Aaron and I both have had a good start to the new year. The longer I teach in Wakulla “Will Kill Ya” County, the more I seem to discover my inner Southern girl. To explain, I am currently sitting in Tallahassee’s very hip co-op. The girl behind me in line had long dreads and smelled like patchouli. A much older man followed me to the cashier, took the other line, and with a wink, said, “I’ll race you.” Now my coffee-drinking neighbor, he sees that I am suppressing laughter at pictures of my kids, and with scathingly overt disappointment says, “I thought you were a student.” Nope—just a regular mother-of-two who spends her time away from her kids looking at pictures of her kids. Anyway, my cashier (I could stick three fingers through the loops that once were her earring holes) says, “Is this it for you?” And, I can’t believe it, but I say—to a girl at least eight years my junior—“Yes, Ma’am.”
I also do something I never thought I’d do. I say curse words. Afterschool with my English teacher friends. As soon as the bell rings we run to each other with some story about some student and swap a couple “I mean, what the hell?!?”s. It feels fantastic.
Meanwhile, life is the perfect combination of mundane and magical at home. In these hectic days of two-kids-under-four, Aaron and I have learned to be careful with each other. Today, Aaron says, “Do you have a plan for dinner?” instead of “What are we having for dinner?” because “do you have a plan” suggests that if I don’t, then he will help think of one while “what are we having” assumes dinner is my exclusive responsibility. And, these are, if anything, the days of non-exclusive responsibilities. It’s a “your turn, my turn” kind of life. Likewise, if I want Aaron to set the table, I am wont to ask, perhaps less subtly, “Do you need me to set the table?”
Clara is apparently being taken over by her body parts. Yesterday, she tells me, “My belly wants to drink your coffee.” Then, she scolds, “No, Belly, no! You are not an adult!” Also, her toes want to get polished and her hair most certainly does not want to get brushed. Clara is teaching William how to share, except her version of sharing is taking whatever William has and exclaiming with pride, “I’m sharing with baby!”

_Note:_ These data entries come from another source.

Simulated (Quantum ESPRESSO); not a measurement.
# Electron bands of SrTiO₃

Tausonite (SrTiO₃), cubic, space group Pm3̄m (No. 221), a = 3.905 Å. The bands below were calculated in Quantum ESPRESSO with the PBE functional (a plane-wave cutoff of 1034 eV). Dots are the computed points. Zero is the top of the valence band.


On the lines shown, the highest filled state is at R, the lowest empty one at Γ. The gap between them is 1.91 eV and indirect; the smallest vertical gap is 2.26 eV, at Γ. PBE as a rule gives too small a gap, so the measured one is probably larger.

Here are a few excerpts from the pictures I most recently downloaded to the computer:
I like the next two not because it’s obvious my hair needs to be washed but because William is being such a William.
“Hey, where’re you going with that?”
“Who’s birthday is it, anyway?”
Oh, poor William. I promise we do sometimes make your sister be nice to you. This may or may not be one of those times.
Precious little thing Clara has definitely discovered jewelry.
I may have mentioned that when we go anywhere, Clara’s first question is, “They got a bathtub there?”
But, it ain’t so bad in the Rubbermaid. They love each other.
Show me your mad face, William.
I’ve caught Clara a couple times reading George in bed.
I took a shower on Saturday. This is what happened.
Clara and Aaron have been going to Sunday School together. I might join them soon once I can be sure that William can hang at the church nursery for two.five hours. Here she is, all purtied (yeah, Wakulla) up for church.
Finally, William can pack it. I found a recipe for homemade cream of corn and he bathed in the stuff. Literally rubbed that junk all over his body.